Jeremy Bamber Forum

OFF TOPIC => General => Topic started by: Jackiepreece on December 17, 2011, 10:45:AM

Title: What Price Justice The Cardiff 3 by Charlie Fox
Post by: Jackiepreece on December 17, 2011, 10:45:AM
by my friend Charlie Fox

What Price Justice?  Convicting three men of murder in 1990… about £10m. Bringing the officers who caused three innocent men to be convicted of that murder to trial in 2011… about £30m. Causing their trial to collapse? Priceless.

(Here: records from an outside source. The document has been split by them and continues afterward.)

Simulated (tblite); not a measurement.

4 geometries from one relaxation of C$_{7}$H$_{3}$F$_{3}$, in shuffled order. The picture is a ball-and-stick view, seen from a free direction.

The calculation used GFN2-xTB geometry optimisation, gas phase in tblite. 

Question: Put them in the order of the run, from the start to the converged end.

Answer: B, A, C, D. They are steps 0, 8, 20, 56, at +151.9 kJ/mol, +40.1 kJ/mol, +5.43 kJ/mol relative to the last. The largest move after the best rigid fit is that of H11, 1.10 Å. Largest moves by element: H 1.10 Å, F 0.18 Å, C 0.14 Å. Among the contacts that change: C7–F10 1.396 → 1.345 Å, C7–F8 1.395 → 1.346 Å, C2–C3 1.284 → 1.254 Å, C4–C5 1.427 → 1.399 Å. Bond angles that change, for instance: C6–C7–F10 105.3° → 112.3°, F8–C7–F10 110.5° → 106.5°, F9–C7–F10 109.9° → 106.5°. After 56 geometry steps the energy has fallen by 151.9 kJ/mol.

On Thursday 1st December 2011, nearly 24 years after Lynette White was brutally stabbed to death by Jeffrey Gafoor, the trial of the former police officers for the corruption that led to the convictions of three innocent men known as ‘The Cardiff Three’ collapsed due to prosecution error, writes Charlie Fox. The case was the most complicated, lengthiest and is expected to be the most expensive of its kind in modern legal history.

This has been the matryoshka doll of cases. At its heart lies the truth, invisible beneath layer upon layer of cocked-up investigations and lengthy court cases. Now the outer layer is superglued shut, the truth lost forever.

In order to understand the importance of the trial of these policemen collapsing, it is vital to understand the investigation which sparked it all.

A brutal murder

The story begins with the brutal murder of Lynette White on Valentine’s Day, 1988. Lynette was a 21-year old prostitute working in Cardiff’s Tiger Bay. She was a pretty girl and made good trade, bringing clients to a flat on James Street in the area. Lynette had a black boyfriend called Stephen Miller, known locally as ‘Pineapple’ due to the way he wore his dreadlocks bunched at the top of his head. At the time Miller was 26 but had an IQ of 75 and the mental capability of an 11 year old. They had a tumultuous relationship and had separated a few days before her death. Miller later claimed to have no knowledge of the flat White used for work, the lease to which was held by her friend, Leanne Vilday, another prostitute. At the time Vilday was living with a third prostitute, Angela Psaila near to James Street. Mark Grommek lived above the flat that White used. At 9pm on the 14th February 1988 Leanne Vilday took the police to White’s flat as she had not seen her for some time and was worried about her. They discovered her body. Fully dressed, she had been stabbed at least 50 times. Her throat had been cut through to her spine.

There was a report that a white man with an injured hand had been seen in the vicinity and police inquiries were for some time aimed at finding him. None of the five eventually charged with White’s murder were white. Despite persistent interviews, police inquiries made no progress until late 1988, when Grommek, Vilday and Psaila, who had until then denied all knowledge of the killing, began to ‘volunteer’ information. Grommek said he had opened the front door to several men including Yusef Abdullahi, known locally as ‘Dullah.’ He stated in interview that the men had gone into Lynette’s flat and he had then heard screams. Vilday, Psaila and Grommek, after months of claiming no knowledge at all, finally each named five men who were later charged with being involved.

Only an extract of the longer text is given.